UK tax level hits its highest rate on record

The UK’s tax level across the economy has risen to its highest rate on record, according to new data from the Organisation for Economic Co-operation and Development (OECD).

The OECD’s annual revenues statistics update found the total tax-to-GDP ratio across the UK hit 35.3 per cent for the 2022/23 financial year.


It marks the highest level since OECD records began in 2000.

This represents a 0.9 percentage point increase from the 34.3 per cent record a year earlier.

The UK tax level marks the highest level since OECD records began in 2000

PA

It ranks the UK as having the 16th highest rate of 38 OECD countries and is 1.3 percentage points above the group’s average of 34 per cent, in relation to tax competitiveness.

Meanwhile, new analysis from commercial real estate firm Altus Group has found the UK has the joint-highest rate of property taxes across the 38 OECD countries.

It found the UK has a ratio equivalent of four per cent of property taxes to GDP.

This compares with an average of 1.5 per cent across the European Union and a 2.9 per cent average against countries in the G7 group of advances economies, according to the research.

Property taxes in the UK include all tax receipts from council tax, business rates, stamp duty land tax (SDLT) and land and building transaction tax (LBTT) in Scotland.

Alex Probyn, president of property tax at Altus Group, said: “The United Kingdom is characterised across the developed world as having higher levels of revenue from taxes on property.

“Our clients already tell us that the level of the business rates tax is a disincentive to invest and an effective tax rate of 54.6 per cent next year for commercial property will do nothing to dispel that.”

The Office for Budget Responsibility (OBR) has forecast a further increase in UK property taxes.

The OBR predicts business rates will rise by £3.2billion from April 1 due to an inflation-linked increase.

Council tax receipts are set to grow by £2.3billion, according to the forecast.

Shadow financial secretary to the Treasury James Murray said: “Working people and businesses are being made to pay the price for their failure on the economy – with 25 Tory tax rises in this Parliament alone.

“Only Labour will grow our economy, replace business rates with a fairer system, and make working people better off.”

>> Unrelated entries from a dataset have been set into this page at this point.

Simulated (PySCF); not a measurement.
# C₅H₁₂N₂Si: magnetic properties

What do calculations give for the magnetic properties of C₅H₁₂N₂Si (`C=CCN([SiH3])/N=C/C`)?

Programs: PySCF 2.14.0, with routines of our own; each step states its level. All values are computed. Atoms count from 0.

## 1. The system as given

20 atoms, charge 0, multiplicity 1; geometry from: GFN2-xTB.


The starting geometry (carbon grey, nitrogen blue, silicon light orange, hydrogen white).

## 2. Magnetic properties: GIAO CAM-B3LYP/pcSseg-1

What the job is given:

A Treasury spokesperson said: “The UK tax system is highly competitive, with the lowest headline rate of corporation tax and the most generous capital allowances in the OECD, while our tax to GDP remains in the middle of the pack in the G7 in 2028-29 – lower than France, Italy and Germany.

“Our autumn statement delivers a £10 billion per year tax cut for businesses by making full expensing permanent, and an over £9 billion per year tax cut for employees and the self-employed, worth over £450 for the average worker on £35,400.”